November 24

1221 – The forces of Genghis Khan defeats those of Jalal ad-Din Mingburnu, Shah of the Khwarazm Empire at the Battle of the Indus, completing the Mongol conquest of Central Asia.

1642 – Dutch explorer Abel Tasman discovers an island he calls Van Diemen’s Land n honor of the Governor of the Dutch East Indies, which is later renamed Tasmania.

1832 – The South Carolina legislature passes the Ordinance of Nullification, declaring that the Federal import tax Tariffs of 1828 and 1832 that helped New England states but less Southern states, null and void in the state, beginning a political crisis between the state and the federal government that would not be resolved until March of the next year.

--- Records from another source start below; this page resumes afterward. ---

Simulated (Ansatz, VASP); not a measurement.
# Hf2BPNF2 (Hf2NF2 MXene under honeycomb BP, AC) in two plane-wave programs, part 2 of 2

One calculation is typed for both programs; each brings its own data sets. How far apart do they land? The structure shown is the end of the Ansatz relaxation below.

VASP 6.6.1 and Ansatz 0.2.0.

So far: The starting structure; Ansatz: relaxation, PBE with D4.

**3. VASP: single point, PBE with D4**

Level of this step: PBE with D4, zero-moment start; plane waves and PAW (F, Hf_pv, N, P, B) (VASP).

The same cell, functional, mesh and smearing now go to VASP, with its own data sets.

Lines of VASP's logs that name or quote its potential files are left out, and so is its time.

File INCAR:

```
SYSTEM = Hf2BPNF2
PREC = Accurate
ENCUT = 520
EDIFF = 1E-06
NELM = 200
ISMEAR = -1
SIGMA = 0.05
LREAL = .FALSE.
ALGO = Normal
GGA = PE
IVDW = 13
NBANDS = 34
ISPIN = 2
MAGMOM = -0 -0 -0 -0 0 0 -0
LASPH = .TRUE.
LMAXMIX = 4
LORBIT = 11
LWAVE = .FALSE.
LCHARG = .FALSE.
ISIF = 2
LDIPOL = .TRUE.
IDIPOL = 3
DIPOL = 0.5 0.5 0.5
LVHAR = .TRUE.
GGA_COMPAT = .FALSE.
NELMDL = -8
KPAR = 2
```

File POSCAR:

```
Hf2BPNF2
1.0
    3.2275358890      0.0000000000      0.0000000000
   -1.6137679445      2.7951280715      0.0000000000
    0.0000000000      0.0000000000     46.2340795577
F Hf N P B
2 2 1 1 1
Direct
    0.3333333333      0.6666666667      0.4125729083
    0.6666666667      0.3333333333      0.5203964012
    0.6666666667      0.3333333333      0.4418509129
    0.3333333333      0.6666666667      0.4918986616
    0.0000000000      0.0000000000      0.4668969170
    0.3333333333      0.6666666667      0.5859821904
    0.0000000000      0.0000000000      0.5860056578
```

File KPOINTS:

1835 – The Texas Provincial Government authorizes the creation of a horse-mounted police force called the Texas Rangers

1859 – Charles Darwin publishes On the Origin of Species.

1877 – Anna Sewell’s novel Black Beauty is published.

1917 – In Milwaukee, 9 members of the Milwaukee Police Department are killed when a bomb – suspected to have been planted by the Galleanist  faction of anarchists – is found at a church and explodes after being taken to the police office, the most deaths in a single event in U.S. police history until the September 11 attacks in 2001.

1943 – Off Tarawa Atoll, the escort carrier USS Liscome Bay is torpedoed by the IJN submarine I-175 and sinks, killing 650 service men, among them PO3 Doris ‘Dorie’ Miller, who was awarded the Navy Cross for actions during the Japanese raid on Pearl Harbor and which Ford Class carrier CVN-81 will be named after.

1944 – The 73rd Bombardment Wing launches the first B-29 bombing attack on Tokyo from the Northern Mariana Islands.

1963 – On live TV, Lee Harvey Oswald, the accused assassin of President John F. Kennedy, is murdered by Jack Ruby in the basement of Dallas police department headquarters.

1969 – The Apollo 12 command module splashes down safely in the Pacific Ocean, ending the second manned mission to land on the Moon.

1971 – During an airline hijacking, a man calling himself Dan Cooper (aka D. B. Cooper) parachutes from a Northwest Orient Airlines plane with $200,000 in ransom money.

1989 – After a week of mass protests against the Communist regime known as the Velvet Revolution, Miloš Jakeš and the entire Politburo of the Czechoslovak Communist Party resign from office, bringing an end to Communist rule in Czechoslovakia.

2016 – The government of Colombia and the Revolutionary Armed Forces of Colombia People’s Army  – FARC – sign a revised peace deal, ending the country’s more than 50 year long civil war.